The money the NBA is throwing around may signal the end of the age. Guys running up and down the court in shorts and tennis shoes making 10-30 million per year. It is insane.
The Nets gave Kevin Durant 160 million for 4 years knowing he has an injury that may reduce him a shell of his former self. I would bet Golden State executives are doing a private dance in their offices…thank you, Brooklyn.
Good for Bobby…he is a nice guy and all Razorback. He’ll have to live in New York, but he can afford it.
$31 million over 2 years. That kind of money blows my mind. If you are smart with that, even after HEFTY taxes, you can be set for life, and those two years are, of course, not his whole career. Is this is first contract after his rookie contract? (I can’t remember how that works).

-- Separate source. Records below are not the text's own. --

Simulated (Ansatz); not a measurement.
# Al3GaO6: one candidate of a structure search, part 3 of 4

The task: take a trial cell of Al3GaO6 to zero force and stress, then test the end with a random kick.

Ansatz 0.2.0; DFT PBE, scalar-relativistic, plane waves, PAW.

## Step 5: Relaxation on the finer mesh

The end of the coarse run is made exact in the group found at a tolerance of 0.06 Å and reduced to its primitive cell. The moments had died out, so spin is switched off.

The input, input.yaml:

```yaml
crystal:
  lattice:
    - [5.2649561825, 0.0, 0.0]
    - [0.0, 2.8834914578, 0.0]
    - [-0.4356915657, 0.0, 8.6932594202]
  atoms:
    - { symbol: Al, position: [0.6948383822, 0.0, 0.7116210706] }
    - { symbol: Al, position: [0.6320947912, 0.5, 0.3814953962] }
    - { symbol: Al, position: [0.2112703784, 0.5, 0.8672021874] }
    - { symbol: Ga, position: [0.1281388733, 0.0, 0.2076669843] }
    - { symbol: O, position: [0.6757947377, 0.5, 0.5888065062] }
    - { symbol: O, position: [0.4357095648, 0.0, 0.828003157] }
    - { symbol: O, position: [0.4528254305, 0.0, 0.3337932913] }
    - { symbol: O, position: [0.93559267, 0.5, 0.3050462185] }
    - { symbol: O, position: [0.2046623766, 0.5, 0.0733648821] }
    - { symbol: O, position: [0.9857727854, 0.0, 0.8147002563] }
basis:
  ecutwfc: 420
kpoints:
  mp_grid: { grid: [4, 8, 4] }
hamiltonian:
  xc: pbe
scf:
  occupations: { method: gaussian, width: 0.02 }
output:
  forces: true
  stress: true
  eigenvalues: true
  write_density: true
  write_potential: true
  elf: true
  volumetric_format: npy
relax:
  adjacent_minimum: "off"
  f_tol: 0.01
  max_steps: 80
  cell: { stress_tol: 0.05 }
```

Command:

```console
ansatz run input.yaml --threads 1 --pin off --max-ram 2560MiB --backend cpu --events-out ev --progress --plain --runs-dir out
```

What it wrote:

Bobby deserves anything and everything he gets. He has worked his butt off to get here. Who would have thought, Bobby and Mike in New York city together. Maybe Bobby can help Mike some in recruiting New York city players.
The current NBA TV deal is $2.7 billion PER YEAR. Divided by 30 teams, that’s $90 million per team without selling a single ticket. The NBA salary cap for 2019-20 is around $109 million, and under the CBA teams are required to spend 90% of that on salaries (and several teams, including the Warriors, will be well over the cap). NBA rosters are 15 players. Divide $109 million by 15 and the average salary is more than $7 million.
Players on their first contract, like BP is just completing, are paid well under that league average (he made less than $7 million for the entire contract). Given that teams are required to have $98 million in salary this season (the 90%) and lots of players are making minimum, if you’re good enough to get that second contract, you almost have to get overpaid.
Here’s Deadspin’s look at Bobby’s deal, why he got overpaid so much (not just because the Knicks are incompetent) and what he might have to do to keep it:
It’s probably true that the Knicks overpaid to get BP, but they are what they are (a league joke) because of bad decisions, and Bobby is benefiting from one of those. NY cleared out a ton of cap room to go after Durant and Irving, got neither one and now have to spend it somewhere (and get someone to approximate KD’s role). That’s why Bobby is getting paid.
Knicks actually refused to pay that kind of money a to be 31 year old KD who is not going to play next year. If KD does not return as KD we know, that may turn out to be a good decision. It will be interesting how it plays out.
But your point remains. Knicks have become a NBA joke. Unfortunately that is the team I followed along with the Lakers.
I was hoping BP ended up on the Lake Show. Would have loved to see him playing the 4 with both Davis and LeBron on the court. But I think the Lakers decided Kawhi or nothing. May bite them in the rear
Bulls offered Bobby more money and more years but less AAV last season to sign an extension. I believe the offer was in the neighborhood of 4/$45mm. Assuming he doesn’t get hurt or have his quality of play drop off a cliff, he should easily eclipse that amount with this contract and the next one.
On his next contract I hope he tries to get to a stable, well-run organization, which he has yet to play for. I’m afarid Knick fans and media will be on his case from day one simply because the Knicks oversold their chances of getting Zion, KD, or Irving. If the team surprises a little, he will get plenty of pub in New York, but his situation has a very low floor
I’ve listened to a few of the national sports talk guys make fun on the Knicks for signing him when bigger fish were available. That’s unfortunate.
The Knicks organization is a laughing stock. Biggest media market in the world, huge budget, but continues to squander it all year after year by signing largely dysfunctional players to oversized, often lengthy contracts. I hope Portis doesn’t get dragged down by it all.